McLennan Architects (“the Claimant”) claimed for payment in relation to architectural and project administration services as well as for work as a contractor carried out at the home of Mr Jones and Ms Roberts (“the Defendants”) in Oxford (“the Property”). The amount of the claim was £235,875.54.
In response the Defendants served a defence which included allegations of fraud on HMRC and overseas. They denied any liability for further payment. The Defendants also issued a Counterclaim for £325,544.33 for breach of contract by the Claimant. The Claimant’s Reply and Defence to Counterclaim vigorously denied any allegation of wrongdoing and noted that “the suggestion that a trail of invoices would assist the Claimant to obtain international work, which by that time it was not seeking, is absurd.” Any losses occasioned to the Defendants by employing others to finish the works were “a product of their own breach and irrecoverable.”

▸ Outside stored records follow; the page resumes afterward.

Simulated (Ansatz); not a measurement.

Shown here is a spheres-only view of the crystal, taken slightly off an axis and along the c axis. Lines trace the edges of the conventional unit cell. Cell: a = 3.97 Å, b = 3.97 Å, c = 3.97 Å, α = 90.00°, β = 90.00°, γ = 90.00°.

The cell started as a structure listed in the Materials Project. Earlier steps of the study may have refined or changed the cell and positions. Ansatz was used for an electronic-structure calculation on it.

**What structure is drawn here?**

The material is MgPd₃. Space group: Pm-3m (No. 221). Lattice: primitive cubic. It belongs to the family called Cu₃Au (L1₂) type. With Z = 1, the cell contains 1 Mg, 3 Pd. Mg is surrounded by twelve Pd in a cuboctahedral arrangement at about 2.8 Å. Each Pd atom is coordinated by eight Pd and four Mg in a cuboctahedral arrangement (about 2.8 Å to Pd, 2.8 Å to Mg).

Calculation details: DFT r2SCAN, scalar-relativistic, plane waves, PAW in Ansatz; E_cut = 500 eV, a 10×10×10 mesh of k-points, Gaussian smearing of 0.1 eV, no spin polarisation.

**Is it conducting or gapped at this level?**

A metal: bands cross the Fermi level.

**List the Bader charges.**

The costs budgets were £316,000 for the Defendants and £201,000 for the Claimant meaning that the costs on each side broadly equated to the sum in issue. The parties had earlier in the year attempted to resolve the claims amicably but with no success. The Court was now asked to determine two applications, one being an application by the Claimant to grant access to their IT expert to the Defendants’ electronic devices to investigate and report on the creation and parts of specific emails (“the IT Application”).
The expert put forward by the Claimant was said to have found no evidence at the Claimant’s end of tampering with the emails at the centre of the fraud allegation. The application, when initially mooted, had been made for access to the Defendants’ electronic devices, and in particular the laptop owned by Mr Jones and a company apparently owned by him. The application had initially included taking a copy of the entire hard drive of that laptop.
The most interesting issue arising out of the Judgement was whether the IT Application should be granted, and what factors should be taken into account when dealing with an application for the inspection of property.
The Judge noted, before reviewing the case law and the Civil Procedure Rules (“CPR”), that the application had, following a strong judicial hint at an earlier hearing, reduced the request for access to four e-mails and the associated metadata. The objections to the application therefore appeared largely to have been waived prior to the hearing.
However the Judge took the opportunity to review the key case law on this issue (M3 Property Ltd v Zedhomes Ltd  EWHC 780 (TCC)) and give guidance on such applications in the future. He noted that in order for the Court to have the power to make an order under CPR 25.1 it must be satisfied that the order is “both necessary and proportionate” and that it is consistent with the Overriding Objective of the CPR.
Mr Justice Akenhead noted the following factors which “might properly and legitimately be taken into account”
- The scope of the investigation must be proportionate;
- The scope of the investigation must be limited to what is reasonably necessary in the context of the case;
- The searches authorised should exclude disclosure of privileged or confidential documents which have nothing to do with the case in question;
- Regard should be had to human rights legislation if the information has nothing or little to do with the case;
- Access to a complete hard drive would rarely be granted unless dedicated to a particular contract or project;
- The court should also require a confidentiality undertaking from any expert or person given access to the electronic devices covered by the order.
In a world when applications for access to specific electronic data and associated metadata are becoming increasingly common, it is worth noting the practical guidance for a party seeking to make such an application that can be taken from this Judgment. Most importantly, don’t be greedy and/or launch a fishing expedition. Any application should be narrowed down to what is really required to prove (or disprove) a claim.
Further, by offering to put in safeguards to ensure that confidentiality and privacy are protected (for example, by proactively offering confidentiality undertakings on behalf of an expert and ensuring both parties have a copy of what is taken) the Courts are much more likely to view any such application favourably.
Finally, Mr Justice Akenhead took the opportunity to emphasise once again that in relatively low value cases where the costs are in line with what is in issue, the Courts will encourage parties to reach a settlement amicably whenever possible.